To supplement my meager income from the Morris office trainee program, I was able to "laugh" on two live television shows. Both The Walter Winchell Show and The Buddy Hackett Show had me laugh and applaud when the audience didn't. (It was pretty often.)
When a job opened up for a projectionist at William Morris, I applied and found myself running a 16mm projection machine, rather ineptly, and booking auditions in the conference room (including one for Elvis Presley, whom I got to know under very different circumstances, but that's for later) until I was promoted to secretary to an agent in the syndication department. The glamour of showbiz proved very unglamorous when my job consisted of selling foreign rights to half-hour television shows the likes of Make Room for Daddy starring Danny Thomas and The Dick Van Dyke Show that the Morris office represented. Toward the fifth boring year I was introduced to the brilliant magazine editor (and lifelong friend) Clay Felker. Although I had little background in talent management, I had learned a lot by osmosis, hanging around with the talent agents, reading the odd script, and the like. And because of my Morris office pedigree, Clay asked if I would handle his young and gorgeous wife, the actress Pamela Tiffin. In short order Clay introduced me to the group of extremely talented writers who represented the "new" form of journalism: Tom Wolfe, Gloria Steinem, Nick Pileggi, Jimmy Breslin, Gail Sheehy, and Nora Ephron. Clay had assembled that group of writers when he was editor of the New York Herald Tribune and founder of New York magazine (I was a minor investor). Clay would introduce me to a whole new world far from the tedium of selling syndication rights, and through Pamela I was introduced to the world of the movies.

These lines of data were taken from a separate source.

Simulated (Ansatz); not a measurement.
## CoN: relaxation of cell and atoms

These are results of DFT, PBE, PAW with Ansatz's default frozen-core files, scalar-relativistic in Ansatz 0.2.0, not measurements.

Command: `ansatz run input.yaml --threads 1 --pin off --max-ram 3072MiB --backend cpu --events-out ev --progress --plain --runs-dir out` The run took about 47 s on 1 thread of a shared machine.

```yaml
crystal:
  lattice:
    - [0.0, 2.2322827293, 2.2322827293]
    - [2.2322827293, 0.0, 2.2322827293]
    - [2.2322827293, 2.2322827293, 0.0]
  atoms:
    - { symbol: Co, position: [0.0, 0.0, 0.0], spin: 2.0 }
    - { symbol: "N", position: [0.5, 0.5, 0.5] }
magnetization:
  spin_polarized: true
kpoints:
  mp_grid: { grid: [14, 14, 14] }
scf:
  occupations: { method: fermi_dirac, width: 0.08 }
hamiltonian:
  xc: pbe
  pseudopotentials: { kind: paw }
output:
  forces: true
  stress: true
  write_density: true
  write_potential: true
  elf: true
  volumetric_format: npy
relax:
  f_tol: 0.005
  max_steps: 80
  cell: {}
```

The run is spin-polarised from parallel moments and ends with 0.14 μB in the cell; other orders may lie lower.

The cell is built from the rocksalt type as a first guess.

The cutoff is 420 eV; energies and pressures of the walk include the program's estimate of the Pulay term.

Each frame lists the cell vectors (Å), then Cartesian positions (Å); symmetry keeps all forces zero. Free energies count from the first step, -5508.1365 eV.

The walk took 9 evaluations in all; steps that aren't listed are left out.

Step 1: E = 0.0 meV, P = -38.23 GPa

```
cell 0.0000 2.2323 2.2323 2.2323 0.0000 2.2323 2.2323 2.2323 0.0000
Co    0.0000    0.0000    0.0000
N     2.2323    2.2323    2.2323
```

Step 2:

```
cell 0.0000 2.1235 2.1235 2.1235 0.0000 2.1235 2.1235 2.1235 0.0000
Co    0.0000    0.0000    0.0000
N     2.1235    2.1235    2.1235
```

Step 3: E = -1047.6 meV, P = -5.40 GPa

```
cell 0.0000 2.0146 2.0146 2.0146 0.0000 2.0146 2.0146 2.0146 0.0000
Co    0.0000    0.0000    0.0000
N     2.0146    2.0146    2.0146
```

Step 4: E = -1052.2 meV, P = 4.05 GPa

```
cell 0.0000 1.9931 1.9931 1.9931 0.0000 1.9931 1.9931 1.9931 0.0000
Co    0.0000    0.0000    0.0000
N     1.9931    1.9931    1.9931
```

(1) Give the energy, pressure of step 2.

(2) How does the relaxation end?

Examining my years as a mediocre (and that's an overstatement) agent, I decided to go into the personal management business with Bob Chartoff, a recent graduate of Columbia Law School who had no desire to be a lawyer. Bob and I met one night when one of his clients, the comic Jackie Mason, was on The Ed Sullivan Show and I was covering it for another William Morris agent who was sick. Bob then wanted me to see a singer he was interested in, who was appearing in a club downtown. I didn't think much of the singer, but I thought Bob was interesting, ambitious, and very smart. Bob soon after asked if I would handle Mason at William Morris. We booked Mason into some high-profile clubs and multiple appearances on live variety shows. Bob then suggested I leave William Morris and join him in the management business. I brought in to our partnership a few of my clients whom the Morris office had no interest in. One, an Englishman, Nat Cohen, was the producer of Carry On Nurse, one of a series of lowbrow comedies, and some minor television dramas. Bob, of course, had his list of singers and comics. Margo never blinked when I told her I was thinking of leaving my secure job at William Morris for the unknown world of personal management. We had no money and two young boys, Charles and David (Adam was yet to come), but Margo, rather than urging caution, was encouraging when I was unsure. It's been the same ever since.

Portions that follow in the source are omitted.